Affirming summary judgment for H&R Block under the FLSA and state laws, the Eighth Circuit said the tax professionals were “trainees” rather than employees while taking the training because none was guaranteed a job with H&R Block and the training primarily benefits the individuals rather than the employer.
“While the CPE [continuing professional education] requirement is no doubt useful to H&R Block in that the training helps educate the tax professionals and keep them current on tax issues, H&R Block does not reap the benefits until after the tax professionals accept the company's offer of employment,” Judge Roger L. Wollman wrote.
“Indeed, H&R Block offers courses on substantive tax topics, and tax professionals enrolled in those courses could apply the training in a job with a different tax preparation service provider,” the court said.
The tax plaintiffs argued H&R Block “receives an immediate economic advantage” from their training as the company charges $20 for access to its training and advertises it has “the best trained and most qualified” tax preparers in the industry.
But the court said the $20 fee is “de minimis,” H&R Block allows tax professionals to satisfy its training requirement though courses offered by other vendors, and the company's advertising does not affect employment status.
The court rejected the plaintiffs' argument that their training primarily benefits H&R Block because the skills learned are nontransferable. That H&R Block's courses use the company's internal systems and software “does not render the skills learned at the training courses nontransferable,” the court said.
The Labor Department's Wage and Hour Division field operations handbook supports the conclusion the tax professionals during training weren't H&R Block employees, the court said.
DOL identifies six criteria for deciding whether trainees are employees, including the relative benefits to the individual and the employer, whether the trainees displace regular workers and if they are entitled to a job after training.
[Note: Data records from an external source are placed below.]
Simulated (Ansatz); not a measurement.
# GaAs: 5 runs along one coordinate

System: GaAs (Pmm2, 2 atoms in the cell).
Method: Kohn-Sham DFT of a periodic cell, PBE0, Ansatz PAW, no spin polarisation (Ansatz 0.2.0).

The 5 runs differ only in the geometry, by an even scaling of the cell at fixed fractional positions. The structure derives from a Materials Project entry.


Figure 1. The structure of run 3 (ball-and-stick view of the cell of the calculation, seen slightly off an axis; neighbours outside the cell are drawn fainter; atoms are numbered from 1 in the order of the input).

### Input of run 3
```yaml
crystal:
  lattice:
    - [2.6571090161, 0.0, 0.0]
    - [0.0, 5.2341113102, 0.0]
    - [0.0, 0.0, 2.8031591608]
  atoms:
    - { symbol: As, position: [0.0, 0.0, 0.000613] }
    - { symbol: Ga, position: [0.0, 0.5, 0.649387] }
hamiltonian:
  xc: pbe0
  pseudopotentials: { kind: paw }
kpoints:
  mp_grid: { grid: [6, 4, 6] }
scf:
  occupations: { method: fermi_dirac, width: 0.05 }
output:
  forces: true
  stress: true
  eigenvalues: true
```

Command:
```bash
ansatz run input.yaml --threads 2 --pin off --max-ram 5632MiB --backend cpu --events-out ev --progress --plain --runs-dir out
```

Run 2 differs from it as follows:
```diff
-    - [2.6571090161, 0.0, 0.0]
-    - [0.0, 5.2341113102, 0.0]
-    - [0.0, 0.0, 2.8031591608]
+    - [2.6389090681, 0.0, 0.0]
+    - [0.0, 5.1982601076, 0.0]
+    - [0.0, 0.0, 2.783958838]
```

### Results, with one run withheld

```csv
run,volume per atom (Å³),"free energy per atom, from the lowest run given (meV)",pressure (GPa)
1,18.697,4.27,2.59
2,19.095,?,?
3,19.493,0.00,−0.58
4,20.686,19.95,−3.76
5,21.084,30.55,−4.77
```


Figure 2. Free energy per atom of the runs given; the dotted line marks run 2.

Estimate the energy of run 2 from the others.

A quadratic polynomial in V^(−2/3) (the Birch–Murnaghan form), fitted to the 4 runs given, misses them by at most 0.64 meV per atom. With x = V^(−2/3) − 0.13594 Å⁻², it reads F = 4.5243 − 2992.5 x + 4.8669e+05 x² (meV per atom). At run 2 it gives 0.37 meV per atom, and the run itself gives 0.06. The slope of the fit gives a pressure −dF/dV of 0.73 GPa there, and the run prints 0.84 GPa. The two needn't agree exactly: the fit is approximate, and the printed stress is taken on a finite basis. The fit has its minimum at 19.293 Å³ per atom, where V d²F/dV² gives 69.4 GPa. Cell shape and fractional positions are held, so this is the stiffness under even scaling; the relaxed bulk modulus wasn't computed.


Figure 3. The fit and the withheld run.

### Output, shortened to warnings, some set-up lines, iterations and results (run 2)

The tax professionals failed to raise a triable issue on any factor, despite their argument H&R Block never informed them in writing they wouldn't be paid for training time, the court said.
That alleged lack of notice “does not create a material factual dispute in light of the evidence that the company handbooks explained that tax professionals must complete the training to be eligible for rehire, that doing so was not a guarantee of future employment and that H&R Block charged [$20] for access to its CPE courses,” the court said.
Judges Diana E. Murphy and Raymond W. Greunder joined in the opinion.
Steuve & Siegel, Lear & Werts, Klafter & Olsen and Whitfield & Bryson represented the tax professionals. Husch & Blackwell, O'Melveny & Myers and Seyfarth Shaw represented H&R Block.